Michael Chandler

Michael Chandler passed away in Vancouver on Jan. 28, 2019. He taught at UBC (1977-2003), and was appointed Professor Emeritus. He was named Canada's only Distinguished Investigator of both CIHR and Michael Smith Foundation for Health Research and will be remembered by colleagues and students as an intellectual force and valued advisor.

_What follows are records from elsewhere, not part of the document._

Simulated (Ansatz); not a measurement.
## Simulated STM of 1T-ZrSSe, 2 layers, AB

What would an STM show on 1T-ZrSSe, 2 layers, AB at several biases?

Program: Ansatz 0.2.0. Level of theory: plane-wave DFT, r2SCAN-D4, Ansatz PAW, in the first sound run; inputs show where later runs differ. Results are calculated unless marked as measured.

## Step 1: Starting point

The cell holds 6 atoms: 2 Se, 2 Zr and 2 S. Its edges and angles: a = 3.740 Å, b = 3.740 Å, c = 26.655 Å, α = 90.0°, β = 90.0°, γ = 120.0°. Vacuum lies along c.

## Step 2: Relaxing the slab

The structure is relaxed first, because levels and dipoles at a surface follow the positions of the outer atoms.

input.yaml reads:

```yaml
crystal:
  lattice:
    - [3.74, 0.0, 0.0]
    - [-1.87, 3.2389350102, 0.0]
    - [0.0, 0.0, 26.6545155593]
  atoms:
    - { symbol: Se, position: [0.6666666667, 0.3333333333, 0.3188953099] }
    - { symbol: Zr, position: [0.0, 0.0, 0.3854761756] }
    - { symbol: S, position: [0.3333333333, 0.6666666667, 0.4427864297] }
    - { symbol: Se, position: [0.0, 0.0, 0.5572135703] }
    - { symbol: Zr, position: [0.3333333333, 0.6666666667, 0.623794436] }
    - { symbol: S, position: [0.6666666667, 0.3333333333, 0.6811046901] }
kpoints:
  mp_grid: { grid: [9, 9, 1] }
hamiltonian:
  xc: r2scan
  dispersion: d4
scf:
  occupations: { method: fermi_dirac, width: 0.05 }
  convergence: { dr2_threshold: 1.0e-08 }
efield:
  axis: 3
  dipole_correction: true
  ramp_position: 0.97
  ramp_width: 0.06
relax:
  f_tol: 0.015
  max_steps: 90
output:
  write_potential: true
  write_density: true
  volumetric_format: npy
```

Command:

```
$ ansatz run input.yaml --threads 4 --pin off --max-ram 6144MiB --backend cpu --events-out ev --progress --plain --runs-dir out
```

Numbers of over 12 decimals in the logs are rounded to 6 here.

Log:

Michael Chandler was a developmental psychologist and Professor Emeritus in UBC’s Department of Psychology. His research interests included social-cognitive development in general, and, more particularly, the cross-cultural study of processes of identity formation and their impact on the health and wellbeing on Indigenous youth. This program of research explores the role that culture plays in shaping young people's emerging sense of ownership of their personal and cultural past, and their commitment to their own and their community's future prospects. In a long series of published research findings his work has made it clear that young persons who lose a sense of their own personal and cultural ‘continuity’ (or place in time) are at special risk to suicide and a host of other negative outcomes, including high accident and school dropout rates.
These efforts earned Dr. Chandler the Killam Memorial Senior Research Prize, the Killam Teaching Prize, and resulted in his having been named President of the Jean Piaget Society for the Study of Knowledge and Development. He was appointed Canada's only Distinguished Investigator of both the Canadian Institutes of Health Research (CIHR) and the Michael Smith Foundation for Health Research.